Then Moses stretched out his hand over the sea, and all that night the Lord drove the sea back with a strong east wind and turned it into dry land. The waters were divided, 22 and the Israelites went through the sea on dry ground, with a wall of water on their right and on their left.

As we often observe, God can make a way where there is no way (or there appears to be no way). He did this at the Red Sea in partnership with Moses. We are ‘workers together with God’(2 Corinthians 6:1), and when Moses did as he was commanded (see 16), God performed the miraculous.

If Moses had just taken it into his head to hold his staff over the sea, it would have been disastrous. But the point is, he played the part he was told to play, and got to partner with God in one of His wonders. It was God who did the supernatural thing, but Moses had his role to play.

When Billy Graham went to Cambridge for a student mission in the mid 1950’s, he was terrified. He was acutely aware that he wasn’t an academic, and he felt insecure. Had he been able to do so without complete loss of face, he would have cancelled the meetings or persuaded some-better qualified man to replace him. ‘I am scared stiff about preaching in Cambridge,’ he told the evangelist Stephen Olford. Interestingly, Stephen counselled him against a philosophical approach, or trying to do something out of his depth. He should remember he was preaching not to students but sinners, and keep things simple.

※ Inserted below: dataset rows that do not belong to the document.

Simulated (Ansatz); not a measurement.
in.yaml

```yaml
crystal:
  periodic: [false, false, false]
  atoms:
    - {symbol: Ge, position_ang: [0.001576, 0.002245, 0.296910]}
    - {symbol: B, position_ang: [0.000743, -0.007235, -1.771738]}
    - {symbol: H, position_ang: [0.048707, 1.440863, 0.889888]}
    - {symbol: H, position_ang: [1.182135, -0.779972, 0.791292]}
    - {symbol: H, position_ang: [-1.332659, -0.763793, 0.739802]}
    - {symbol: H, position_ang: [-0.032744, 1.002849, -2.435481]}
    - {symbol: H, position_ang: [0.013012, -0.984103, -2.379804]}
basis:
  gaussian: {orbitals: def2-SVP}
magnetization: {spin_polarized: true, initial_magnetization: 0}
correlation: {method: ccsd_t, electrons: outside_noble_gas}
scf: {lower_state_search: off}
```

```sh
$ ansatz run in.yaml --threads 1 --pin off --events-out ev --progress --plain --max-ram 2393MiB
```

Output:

Graham found that hard to swallow, and in the first few meetings he attempted something somewhat intellectual, and it fell flat, so he resumed his normal approach, and he generated an enthusiasm among the students that some compared to D.L.Moody’s historic visit in 1882.

When we do what God has given us to do, using the gifts He has given us – well, that’s when the miracles happen.

PRAYER: Lord help me to be content to be who you have made me to be, and  do just what you have given me to do.